If you do the disparity between Bengie Molina and Buster Posey's projected OBP, will I need a widescreen monitor to view the graph?

Sep 10, 2009 13:48 PM
rating: 10
 
Ira

This is a very interesting analysis. Of course, depending on OBP is simplistic. Also, its not always that a given player is replace. sometimes they are "displaced". I remember back to just before spring training when the decision was made to move Michael Young to third base, bench Hank Blalock, and install Elvis Andrus at Shortstop.

I'd guess you'd have to compare Elvis' OBP to Blalock's.... which has worked out with Elvis' .340 to Blalock's .278

but the real gain here was on defense, which was improved at 2 positions. Elvis was much better than Mike Young at shortstop, and Young was better than Blalock at third. You can go even further because Blalock wasn't the only one to man third in 2008. You had Ramon Vazquez (ugh), German Duran (help), Chris Davis (shoot me), and Travis Metcalf (gack) all log 10+ games at third. Also because of that, 5 players manned first base (Davis, Blalock, Chris Shelton, Frank Catalanotto, and Ben Broussard).

In contrast, the 2009 infield has been relatively set, with Elvis at short, Young at third, Kinsler at second and Davis (or Blalock) at first. With Omar backing up at second, third, and short.

Sep 10, 2009 14:03 PM
rating: 0
 
drmboat
(754)

Dan-
The Wieters example should show the failing in your methodology...the break-even OBP is only that high because you continually expect Wieters to have his PECOTA distribution despite the mounting evidence that shows that the forecast is wrong. As of today, Zaun's .319 would be marginally better than Wieters .310, yet your analysis would still expect Wieters to mash going forward and would not take into account the .310.

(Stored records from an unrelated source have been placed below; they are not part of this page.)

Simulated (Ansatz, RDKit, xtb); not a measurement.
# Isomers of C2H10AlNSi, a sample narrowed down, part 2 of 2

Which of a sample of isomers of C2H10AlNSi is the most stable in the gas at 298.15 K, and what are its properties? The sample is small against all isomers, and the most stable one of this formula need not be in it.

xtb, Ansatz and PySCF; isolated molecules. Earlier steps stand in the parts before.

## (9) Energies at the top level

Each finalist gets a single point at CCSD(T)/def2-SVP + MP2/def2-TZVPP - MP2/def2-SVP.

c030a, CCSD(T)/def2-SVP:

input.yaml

I think you'd have a better analysis if you used Wieters expected curve and adjusted it as time went forward. Once it was pretty clear that Wieters wasn't going to have a .400 OBP the difference between him and Zaun should have looked much smaller.

Sep 10, 2009 14:19 PM
rating: 2
 
BP staff member Dan Malkiel
BP staff

This part of the analysis is meant to determine who should start at the beginning of the season, so I haven't yet considered Wieters' MLB performance. I will be doing exactly that in part 2.

Sep 10, 2009 14:21 PM
 
harderj

Thanks for the clarification. I, too, missed that this was a start of the season analysis. Looking forward to part 2!

Sep 11, 2009 08:01 AM
rating: 0
 
roryasdfasdf

The Wieters example really shows this methodology needs a little bit of tweaking. If Zaun was posting a .400 OBP this analysis would suggest replacing him with Wieters when a .400 OBP would make Zaun the 2nd best catcher in baseball in terms of OBP. Clearly that doesn't make a lot of sense.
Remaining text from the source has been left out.